SCOTUS to Determine Scope of Second Amendment

SCOTUS to Determine Scope of Second Amendment

Kennesaw , GA –-(AmmoLand.com)- On Nov. 16, 2009, the NRA filed a brief with the U.S. Supreme Court as Respondent in Support of Petitioner in McDonald v. City of Chicago. The NRA brief asks the U.S. Supreme Court to hold that the Second Amendment applies to state and local governments through the Fourteenth Amendment.

The McDonald case is one of several that were filed immediately after last year’s decision in District of Columbia v. Heller, in which the Court upheld the Second Amendment as an individual right and invalidated Washington, D.C.’s ban on handgun possession, as well as the city’s ban on keeping loaded, operable firearms for self-defense in the home.

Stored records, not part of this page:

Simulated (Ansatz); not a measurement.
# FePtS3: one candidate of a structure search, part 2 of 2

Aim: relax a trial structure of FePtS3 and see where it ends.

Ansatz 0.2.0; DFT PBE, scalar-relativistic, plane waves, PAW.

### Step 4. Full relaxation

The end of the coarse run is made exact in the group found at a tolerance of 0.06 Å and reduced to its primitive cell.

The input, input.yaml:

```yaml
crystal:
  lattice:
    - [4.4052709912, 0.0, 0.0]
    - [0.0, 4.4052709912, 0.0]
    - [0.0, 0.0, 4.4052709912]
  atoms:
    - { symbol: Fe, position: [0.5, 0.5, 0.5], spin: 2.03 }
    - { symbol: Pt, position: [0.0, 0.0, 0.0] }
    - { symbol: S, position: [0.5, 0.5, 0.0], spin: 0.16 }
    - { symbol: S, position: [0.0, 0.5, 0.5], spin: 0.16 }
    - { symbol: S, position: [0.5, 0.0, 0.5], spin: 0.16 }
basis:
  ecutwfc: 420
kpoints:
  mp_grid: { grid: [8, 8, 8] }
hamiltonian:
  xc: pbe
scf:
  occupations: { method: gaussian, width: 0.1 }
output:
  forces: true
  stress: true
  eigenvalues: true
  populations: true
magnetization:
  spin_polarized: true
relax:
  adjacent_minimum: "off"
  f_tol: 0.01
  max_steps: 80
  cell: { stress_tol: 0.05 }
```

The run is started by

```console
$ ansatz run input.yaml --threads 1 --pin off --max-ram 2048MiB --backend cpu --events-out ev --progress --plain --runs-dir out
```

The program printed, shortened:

In September, the Supreme Court agreed to consider the McDonald case, on appeal from the U.S. Court of Appeals for the Seventh Circuit. That court incorrectly claimed that prior Supreme Court precedent prevented it from holding in favor of incorporation of the Second Amendment. As the NRA argued at the time, the Seventh Circuit should have followed the lead of the Ninth Circuit Court of Appeals decision in Nordyke v. King, which found that Supreme Court precedent does not prevent the Second Amendment from applying to the states through the Fourteenth Amendment’s Due Process Clause.

Support for incorporation of the Second Amendment is very strong, and numerous additional briefs have recently been filed and signed by both federal and state officials.

Recently, an overwhelming, bipartisan majority of members of the U.S. House of Representatives and the U.S. Senate signed an amicus curiae, or “friend of the court,” brief supporting the NRA’s position that the Second Amendment is incorporated against the states through the Fourteenth Amendment. The amicus brief bears the signatures of a record 251 Members of Congress and 58 Senators—the most signers of a congressional amicus brief in the history of the Supreme Court.

In addition to the federal brief, a large bipartisan group of state legislators and other elected officials from all 50 states, along with more than three-fourths of state attorney generals also filed amicus curiae briefs in the McDonald case this week. They, too, are supporting the NRA’s position that the Second Amendment is incorporated against the states through the Fourteenth Amendment.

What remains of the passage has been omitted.